Ride of the Valkyries wasn’t exactly the music I was expecting to accompany the opening scene of Pygmalion last night, but that was what we were treated to!
Surprisingly, I think it was my first trip to the Garrick Theatre, and although we had GREAT tickets in the stalls, I was rather surprised at how loud the tubes travelling under us to Leciester Square were, and even more so at how muted the sound of the actor’s voices were unless they were facing directly into the audience.
Still, Rupert Everett was rather a treat as the infamous ‘Enry ‘Iggins. Although no Rex Harrison, he cut a rather fine figure on stage, playing an altogether more socially inept, dark and brooding professor than Harrison ever would have done. I have never noticed how deep-set Everett’s eyes are, which became quite distracting as he never appeared to be looking directly at any of his fellow actors!
Peter Eyre was a perfect Colonel Pickering (try saying that 5 times in quick succession), a welcome light and gentlemanly distraction I felt not just for Eliza, but for the audience as well!
Diana Rigg was fabulous and Henry’s mother – both maternally accepting but despairing of her offspring, and the comical ‘undeserving poor’ of Eliza’s dad was given a wonderful performance by Brendan Hooper.

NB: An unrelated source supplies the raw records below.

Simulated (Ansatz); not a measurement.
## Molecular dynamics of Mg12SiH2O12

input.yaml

Housekeeper Mrs Pearce was Roberta Taylor (Irene from Eastenders YEARS ago – took me AGES to work out where I’d seen her before) and finally, another ex-Eastender (apparently) played the girl herself, Essex girl Kara Tointon. Having not seen ANY Eastenders episodes for years, I have no idea at all who she was, but she played a pretty good Eliza, although to be honest, she seemed to be playing Audrey Hepburn playing Eliza – if that makes sense.
Following her ‘transformation’, she spoke with that unusual clipped accent that only Hepburn had, but Tointon pulled it off pretty well – however, I wasn’t quite as convinced by her original ‘flower-girl’ accent, which, being an Essex Girl myself originally, I would have thought she should have managed pretty well!
The set managed to be both simple and elegant, but there were points where I was expecting them to break into song, and it was almost disappointing when they didn’t – but of course, this is Pygmalion, NOT My Fair Lady!
That was brought home to us once again at the end, whihc neither me or my friend was expecting, and were both a little surprised and disappointed by – both for it’s abruptness and difference to the musical. That, and the sheer anger of Everett’s Higgins was a bit of a shock – he was literally spitting his dialogue at Eliza through a lot of the play. NOT quite what we expected from ‘Poor Professor Higgins’.
But, still, it was very good, very well-acted and a lovely evening out (although no willies on show, unlike our last outing).